New Relic strikes again! Kudos to New Relic’s RPM for helping us isolate an issue in production.
We noticed an increase in latency (12 -> ~25ms) over the past week and did a deployment this morning (marked by the vertical line) to see if it would fix the issue.
Unfortunately it didn’t fix the issue. We did some additional troubleshooting and tracked the slowness down to only happening on calls that were using Redis for Resque jobs. Turns out, redis was recently reconfigured to persist to disk every 10 minutes (configuration: save 600 100000). This is completely the wrong configuration to have when using resque at the level we use it. Our resque environment handles over 50 million queue jobs a day. In the 10 minutes it will take to write this blog post it will have completed nearly half a million jobs.
That’s quite a large amount of throughput, and it makes no sense to be writing all these changes to disk. This led me to make a change in redis’ configuration which caused additional high load on the systems. This is reflected by the large spike after the deployment, which confirmed my belief that redis was experiencing increased latency of enqueuing items via resque. The fix? Good question. There are multiple ways to fix this scenario — turn off persisting to disk entirely, increase the save configuration flag to a higher interval, decrease the IO latency when writing to disk (faster disks), and many others.

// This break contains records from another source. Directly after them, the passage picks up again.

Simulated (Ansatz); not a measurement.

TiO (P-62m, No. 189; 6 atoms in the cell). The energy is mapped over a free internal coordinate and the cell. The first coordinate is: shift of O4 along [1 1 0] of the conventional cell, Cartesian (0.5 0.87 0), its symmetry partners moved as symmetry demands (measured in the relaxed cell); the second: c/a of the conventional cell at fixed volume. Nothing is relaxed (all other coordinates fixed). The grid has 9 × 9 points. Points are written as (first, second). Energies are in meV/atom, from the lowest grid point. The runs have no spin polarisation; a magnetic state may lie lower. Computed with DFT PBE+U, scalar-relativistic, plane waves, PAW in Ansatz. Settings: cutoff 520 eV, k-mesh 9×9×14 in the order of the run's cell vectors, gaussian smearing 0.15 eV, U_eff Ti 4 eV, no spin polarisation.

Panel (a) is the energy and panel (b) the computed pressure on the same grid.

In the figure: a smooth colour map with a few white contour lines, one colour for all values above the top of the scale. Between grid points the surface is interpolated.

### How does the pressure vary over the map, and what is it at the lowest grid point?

For now, I changed persisting to disk to once an hour, and as you can see the change was immediately reflected. Going forward, we are planning to implement a non-blocking local buffer (another level of queueing) before being put into resque to reduce the latency of the API to the clients, which in turn gives an overall better user experience.
Onward we scale!
If you haven’t yet played around with New Relic I believe they have a free version which could be of great use to you — we at OMGPOP can’t recommend it enough.